Similar results have been obtained by PhD researchers on beavers and their impacts in the River Tay catchment in Scotland, yet we are still experiencing resistance to the return of the species to the UK. It saddens me greatly that board members and staff of the then newly created Scottish Natural Heritage discussed the need to reintroduce the beaver in the early 1990s and here we are, 25 years later, still dithering about full-scale recovery. Then, our interest was very much about the ecological and wildlife benefits they would bring. Now, though, with an ever-increasing recognition that we must restore natural processes for the benefit of people as well as wildlife, we have the evidence that beavers can help alleviate downstream flooding, maintain water in streams in times of drought, slow down the run-off loss of soils and help prevent agricultural chemicals from pouring down rivers and into lochs, estuaries and the sea. You would think it’s a no-brainer. Sadly, that’s not how it works at present, but it has to change. That’s another area where our young people  can encourage adults to see sense before it’s too late.

Photo by Laurie Campbell

 

Red Kites

In a few weeks the red kites will be soaring above their nesting sites, nowadays throughout Scotland and England, yet 30 years go before reintroduction the only ones were in Wales.
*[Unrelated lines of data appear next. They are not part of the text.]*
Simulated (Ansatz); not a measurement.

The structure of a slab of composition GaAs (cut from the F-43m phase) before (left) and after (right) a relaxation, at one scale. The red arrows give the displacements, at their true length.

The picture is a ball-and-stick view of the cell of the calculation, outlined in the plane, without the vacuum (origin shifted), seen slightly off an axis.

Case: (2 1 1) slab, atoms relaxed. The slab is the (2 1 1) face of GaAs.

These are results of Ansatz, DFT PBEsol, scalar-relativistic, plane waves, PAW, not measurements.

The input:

Today I came across this link to a specially commissioned engraving by Alison Kinnaird in 2003 for the National Gallery of Scotland of the kite story.

https://www.nationalgalleries.org/art-and-artists/76227/roy-dennis-born-1940

Roxy roosting away from home some nights

Roxy is ranging more widely in her home range in November – just over 40 square kilometres. On 4 nights in November she roosted in pine plantations inland from the Crook Inn in Tweedsmuir. She was also to the east of Broad Law at 2pm on 17th November

Mackay has settled in North Angus

Mackay has stopped ranging so widely and seems to be settled on moorland in Angus  SE of Mount Keen; ranging in an area of just 5 square kilometres

Ranging in NW Sutherland

Globe was ranging in November in a large area of 930 square kilometres between Lochinver and Scourie

Loyal settled in very NW of Sutherland

Loyal is now living along the north-west coast of Sutherland between Sandwood Bay north to Cape Wrath Lighthouse and east to Kearvaig Bay. At 8am on 31st October she was flying at 50 metres above Kearvaig river mouth. Otherwise she moves down to moorland just north of Kinlochbervie

Altruism and profligacy

The jays are flying high again and that’s because it’s October. For the rest of the year they rather skulk around the woods yet you know they are there from their raucous calls. But now the oak trees are full of ripe acorns and that’s what the jays are harvesting. For some reason after they have stuffed four or five acorns into their gullets and they’ve got the last one gripped in their bills they leave the trees and fly high across the countryside instead of low into woods. I saw them yesterday morning when I was out for a walk and they were taking the acorns about three quarters of a mile to a scraggy area of small trees and grassland. This is where they must have been burying the future food supplies. But why do they fly so high, it cannot be that they want to know where they’re going, but I wonder if it’s to avoid predators. Jays feature regularly in the diet of goshawks living in the forests.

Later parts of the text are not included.